This is the second example:

styling node:

<style tts:textAlign="right" xml:id="style0"/>
<style tts:color="white" xml:id="style1"/>
<style tts:textAlign="center" xml:id="style2"/>
<style tts:color="magenta" xml:id="style3"/>
<style tts:color="green" xml:id="style4"/>
<style tts:color="yellow" xml:id="style5"/>
<style tts:color="cyan" xml:id="style6"/>

raw xml:

<p begin="1362920000t" end="1376670000t" region="region1" style="style2" tts:extent="80.00% 5.33%" tts:origin="10.00% 84.67%" xml:id="subtitle10"><span style="style3">¡Dejad de moverle!</span></p>
<p begin="1397920000t" end="1413750000t" region="region1" style="style2" tts:extent="80.00% 5.33%" tts:origin="10.00% 84.67%" xml:id="subtitle11"><span style="style4">¡No mováis la valla!</span></p>
<p begin="1416670000t" end="1436250000t" region="region1" style="style2" tts:extent="80.00% 10.66%" tts:origin="10.00% 79.34%" xml:id="subtitle12"><span style="style1">(EN INGLÉS) ¡Soy refugiado!</span><br/><span style="style1">¡Soy refugiado!</span></p>

script output:

11
00:02:16,292 --> 00:02:17,667
<i>¡Dejad de moverle!</i>

12
00:02:19,792 --> 00:02:21,375
<i>¡No mováis la valla!</i>

13
00:02:21,667 --> 00:02:23,625
<i>(EN INGLÉS) ¡Soy refugiado!</i>
<i>¡Soy refugiado!</i>

I tried to fix it checking which lines cointain italic as "tts:fontStyle" and making an string with all the styles with italics for use it with regex to decide lines with and without <i> tags. But the problem I found is the lines with both spans, with and without italics, and it makes it wrong:

code:

styles = collection.getElementsByTagName("style")

italics = []
non_italics = []

for style in styles:
   if style.hasAttribute("tts:fontStyle"):
      if (style.getAttribute("tts:fontStyle") == "italic"):
          italics.append(style.getAttribute("xml:id")[-1])
   else:
       non_italics.append(style.getAttribute("xml:id")[-1])

italitcs_str = ""
non_italics_str = ""

for a in italics:
    italitcs_str+=a

for a in non_italics:
    non_italics_str += a
span_start_tags = re.search(span_start_re, s)
span_start_no_tags = re.search(span_start_re_not, s)
if span_start_tags:
    s = u"<i>".join(s.split(span_start_tags.group()))
if span_start_no_tags:
    s = u"".join(s.split(span_start_no_tags.group()))

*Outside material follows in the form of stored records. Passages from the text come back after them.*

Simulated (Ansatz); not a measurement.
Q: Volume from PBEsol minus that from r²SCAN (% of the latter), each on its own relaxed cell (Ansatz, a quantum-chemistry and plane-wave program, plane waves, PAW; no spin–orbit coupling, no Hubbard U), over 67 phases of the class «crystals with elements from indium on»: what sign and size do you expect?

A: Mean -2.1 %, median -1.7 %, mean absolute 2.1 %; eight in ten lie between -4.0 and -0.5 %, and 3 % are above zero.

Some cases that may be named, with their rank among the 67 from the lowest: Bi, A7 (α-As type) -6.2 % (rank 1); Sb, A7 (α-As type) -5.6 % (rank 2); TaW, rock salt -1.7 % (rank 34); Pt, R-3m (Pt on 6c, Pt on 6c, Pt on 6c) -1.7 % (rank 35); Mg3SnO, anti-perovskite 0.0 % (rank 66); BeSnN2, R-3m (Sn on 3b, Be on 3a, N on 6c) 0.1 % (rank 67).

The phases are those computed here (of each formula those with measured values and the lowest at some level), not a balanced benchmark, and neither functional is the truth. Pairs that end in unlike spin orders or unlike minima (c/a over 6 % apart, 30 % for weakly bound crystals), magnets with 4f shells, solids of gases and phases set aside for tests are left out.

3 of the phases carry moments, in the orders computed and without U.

Only if line match with regex WITH italics, add <i> and </i> at the end.

But with lines with both spans, I get this result:

Lines only with OR without italic: (same lines as first example)

1
00:00:06,006 --> 00:00:09,009
UNA SERIE ORIGINAL DE NETFLIX

2
00:00:25,358 --> 00:00:28,570
ANDALUCÍA, ESPAÑA, ACTUALIDAD

3
00:00:55,096 --> 00:00:57,307
<i>Toda la vida he soñado con la muerte.</i>

4
00:00:58,183 --> 00:01:00,602
<i>Abandono mi cuerpo y me veo desde arriba.</i>

Lines only with AND without italic: (same line as first example)

436
00:38:02,613 --> 00:38:04,740
Hay fiestón. Una </i><i>rave</i> en la cárcel.</i>

Thanks!

isaacbernat commented 4 years ago

Thanks for the comments @maresjj , I see you put effort in it. I have 2 suggestions.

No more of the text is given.